Section 76!

Metamedium concept experience

Concept Experience: MetaMetaMeta

Consider the following two paragraphs from the “Conclusion” to Alan Kay and Adele Goldberg’s essay “Personal Dynamic Media”:

What would happen in a world in which everyone had a
Dynabook? If such a machine were designed in a way that
any owner could mold and channel its power to his own
needs, then a new kind of medium would have been created:
a metamedium, whose content would be a wide range of
already-existing and not-yet-invented media….

Some mass items, such as cars and television sets, attempt
to anticipate and provide for a variety of applications in a
fairly inflexible way; those who wish to do something
different will have to put in considerable effort. Other items,
such as paper and clay, offer many dimensions of possibility
and high resolution; these can be used in an unanticipated
way by many, though tools need to be made or obtained to
stir some of the medium’s possibilities while constraining
others.

For this concept experience, choose three of your own blog posts that most clearly demonstrate the use of personal, interactive, networked computing as a “metamedium,” as something with “unanticipated” or surprising uses, as something inspired by the medium’s possibilities. For each of these three earlier posts, tell the story of how you went about imagining it, designing it, and writing it. Tell us the “backstory.” How did you “mold and channel [the] power” of the metamedium to your “own needs”? And of course, be sure to link to the posts you’re discussing. Or you may decide to reprint each of the three posts in this one big post and offer commentary below each.
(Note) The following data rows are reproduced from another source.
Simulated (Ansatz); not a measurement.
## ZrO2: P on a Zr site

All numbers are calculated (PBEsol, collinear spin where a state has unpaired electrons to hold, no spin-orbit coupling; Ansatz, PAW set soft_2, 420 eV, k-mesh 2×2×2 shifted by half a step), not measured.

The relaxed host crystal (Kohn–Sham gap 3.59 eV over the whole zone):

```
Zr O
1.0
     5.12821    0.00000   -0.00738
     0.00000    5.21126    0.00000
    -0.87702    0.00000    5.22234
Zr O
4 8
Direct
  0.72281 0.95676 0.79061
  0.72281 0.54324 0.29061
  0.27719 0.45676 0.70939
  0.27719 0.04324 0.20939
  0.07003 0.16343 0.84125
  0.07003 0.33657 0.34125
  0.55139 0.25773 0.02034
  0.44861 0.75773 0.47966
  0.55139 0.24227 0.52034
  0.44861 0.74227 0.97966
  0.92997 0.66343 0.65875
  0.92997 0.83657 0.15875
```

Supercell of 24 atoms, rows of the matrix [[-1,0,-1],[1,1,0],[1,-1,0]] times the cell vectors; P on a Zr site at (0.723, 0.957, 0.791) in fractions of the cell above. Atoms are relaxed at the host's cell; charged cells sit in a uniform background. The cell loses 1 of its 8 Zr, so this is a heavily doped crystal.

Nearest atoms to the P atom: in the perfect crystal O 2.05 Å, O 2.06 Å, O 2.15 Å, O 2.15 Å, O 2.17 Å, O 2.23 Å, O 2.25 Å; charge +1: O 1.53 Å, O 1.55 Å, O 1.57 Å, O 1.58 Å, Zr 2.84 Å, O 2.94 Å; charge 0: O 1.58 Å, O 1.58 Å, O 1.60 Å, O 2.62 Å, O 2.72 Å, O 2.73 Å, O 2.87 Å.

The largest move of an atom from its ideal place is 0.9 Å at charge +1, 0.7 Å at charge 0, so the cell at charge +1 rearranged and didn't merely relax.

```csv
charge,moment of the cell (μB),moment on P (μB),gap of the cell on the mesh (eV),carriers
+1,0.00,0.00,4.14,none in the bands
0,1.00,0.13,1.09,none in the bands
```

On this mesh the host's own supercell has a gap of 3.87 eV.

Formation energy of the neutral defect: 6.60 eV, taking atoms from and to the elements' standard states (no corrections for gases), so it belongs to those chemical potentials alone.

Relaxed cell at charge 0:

In other words, think of this concept experience as a “making of” kind of assignment, like one of the extras you might find on a DVD or Blu-Ray of a movie or TV show. The result will be a meta-post about how three or your earlier posts used the “metamedium” of computing (and the World Wide Web that links us) with all its “many dimensions of possibility and high resolution,” more like “paper and clay” and less like “cars and television sets.”